/ 26 June 2006

Meet Britain’s other black farmer

Last month, it was announced that Wilfred Emmanuel-Jones was among the 100 candidates on British Conservative Party leader David Cameron’s so-called ”A-list” of Tory candidates. Emmanuel-Jones was described by the press, as he has been many times before, as ”Britain’s only black farmer”. But actually there’s at least one other black farmer in Britain today — and his name is David Mwanaka.

Mwanaka was living near Tottenham football club in north London when he began growing white maize on a small plot of his landlord’s back garden. It was a long way from the cool mountains of eastern Zimbabwe where he had once helped his father grow cabbages and potatoes, but somehow it felt like coming home.

Today, he is a fully fledged farmer with eight hectares in Enfield, north London, another six in Salisbury, and customers the length and breadth of the country. He has the curious distinction of not only being one of the two black farmers in Britain (so far as we know), but of being the only producer of white maize in the country.

Mwanaka, who worked as a journalist before coming to Britain, admits it has not been an easy career choice. He says it took him six years of experimentation to produce a successful crop, and even then he didn’t have the customers to sell it to. ”When I started I didn’t know how it was going to turn out,” he says, perched on the sofa of his house in Tilbury, Essex. ”It’s just like walking in a dark tunnel, you simply don’t know what is going to be at the end. But I really love seeing plants grow, so I kept at it.”

The first year was a disaster. The wide-leafed plants grew tall but never produced the plump, white corn Mwanaka had craved since arriving in England. But the 40-year-old was undeterred. Working as a traffic warden during the day to make ends meet, he ignored the advice of the experts who said the African crop could not be grown in a British climate. ”I never saw him,” says his wife, Brenda. ”It used to annoy me! He would come home, say hi, hi, hi. I’d ask him if he wanted a cup of tea and he’d just go straight out into the garden.”

The family moved, this time to a house with its own garden, and Mwanaka’s experiments continued. The plants finally grew to over 6ft tall but still there was no crop. Then finally, after six years of evenings spent planting and digging, Mwanaka’s passion paid off. He had his white maize.

Although he grew up in Nyanga, a rural part of Zimbabwe where both his father and uncles worked on the land, farming was the last thing on Mwanaka’s mind when he came to England in 1991. A long-standing writer of poetry, plays and short stories, he had been a journalist for an adult literacy magazine for a year when he decided it was time to leave his home country.

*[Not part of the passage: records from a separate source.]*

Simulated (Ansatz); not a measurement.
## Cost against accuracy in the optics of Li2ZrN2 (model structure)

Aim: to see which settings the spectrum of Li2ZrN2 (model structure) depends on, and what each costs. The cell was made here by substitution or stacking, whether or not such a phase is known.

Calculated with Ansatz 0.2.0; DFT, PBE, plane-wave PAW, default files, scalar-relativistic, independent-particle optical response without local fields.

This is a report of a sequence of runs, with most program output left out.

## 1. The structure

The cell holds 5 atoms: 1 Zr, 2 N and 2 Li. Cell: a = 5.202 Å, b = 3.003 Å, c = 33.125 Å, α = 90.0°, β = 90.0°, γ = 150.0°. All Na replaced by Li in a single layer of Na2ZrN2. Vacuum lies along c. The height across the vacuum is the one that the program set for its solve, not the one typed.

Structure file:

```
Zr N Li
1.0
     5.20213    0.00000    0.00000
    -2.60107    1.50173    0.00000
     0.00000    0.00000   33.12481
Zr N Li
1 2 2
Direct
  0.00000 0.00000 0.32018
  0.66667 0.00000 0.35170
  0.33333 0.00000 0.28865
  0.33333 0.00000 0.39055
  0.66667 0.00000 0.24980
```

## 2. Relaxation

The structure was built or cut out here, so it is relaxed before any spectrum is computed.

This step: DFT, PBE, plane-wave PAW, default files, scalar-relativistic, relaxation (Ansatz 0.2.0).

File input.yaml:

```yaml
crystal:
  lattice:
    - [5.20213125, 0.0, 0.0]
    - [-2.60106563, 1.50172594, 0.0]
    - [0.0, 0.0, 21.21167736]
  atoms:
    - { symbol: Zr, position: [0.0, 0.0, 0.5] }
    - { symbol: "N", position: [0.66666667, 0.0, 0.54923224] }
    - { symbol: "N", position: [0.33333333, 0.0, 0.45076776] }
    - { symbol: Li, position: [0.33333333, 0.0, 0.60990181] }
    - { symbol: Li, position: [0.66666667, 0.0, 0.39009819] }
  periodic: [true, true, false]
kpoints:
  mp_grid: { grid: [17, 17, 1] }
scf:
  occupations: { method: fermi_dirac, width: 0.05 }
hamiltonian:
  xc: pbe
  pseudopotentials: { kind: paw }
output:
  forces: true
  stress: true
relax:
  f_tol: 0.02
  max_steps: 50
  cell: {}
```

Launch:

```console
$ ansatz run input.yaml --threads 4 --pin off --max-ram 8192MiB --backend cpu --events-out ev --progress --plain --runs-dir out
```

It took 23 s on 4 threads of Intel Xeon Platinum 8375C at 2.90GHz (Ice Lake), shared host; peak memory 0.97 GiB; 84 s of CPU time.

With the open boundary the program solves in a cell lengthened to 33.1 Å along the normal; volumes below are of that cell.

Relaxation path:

”There was no freedom of the press in Zimbabwe,” he says, his clipped, precise Southern African accent still in evidence. ”You can never be objective, you can never write the truth. So many journalists were imprisoned. I worked for a magazine covering trade-union and political issues, so we were not always on the government’s side. I was never detained but there was always that fear that the secret agents were behind you.”

When he joined his brother, who had moved to London in the 1980s, he assumed he would continue with his career as a writer. ”I did a diploma at the London School of Journalism. After that I thought, yeah, well, now I can get a job. But I couldn’t get a job,” he says. ”Then I did a degree in politics and sociology and still I couldn’t get a job. I tried most of the newspapers. I can’t blame them. Suppose you were to move to Zimbabwe and you were going for a job at a newspaper, you probably wouldn’t get it.”

He did a succession of jobs: in a factory, as a chef, as a parking attendant. ”I thought when I applied for the parking attendant job that I wouldn’t tell them I was a journalist because they would think I was undercover.” He laughs a loud laugh. ”I did a lot of jobs and I didn’t like any of them. It was hard, it was frustrating. I thought, why am I doing this? I should be doing something better.” And so the garden, and achieving his dream of growing white maize, became an outlet for his frustrations.

Finally, having successfully raised the crop, it was time to find some land. He began by knocking on the doors of farmhouses on the outskirts of London and asking farmers whether they had any land to let. ”I bet none of them ever thought I was serious,” he says. ”They all thought no, he’s up to something. I mean, if someone comes round to your door asking if you have any land to grow white maize, which you’ve never even heard of . . . it’s very suspicious.”

The family’s luck changed when they put an advert for farmland in classifieds paper Loot and were contacted by a journalist wanting to do a story. ”After the article appeared, two people approached us. One was in Wales, which was too far, and one in Enfield. We went for Enfield.”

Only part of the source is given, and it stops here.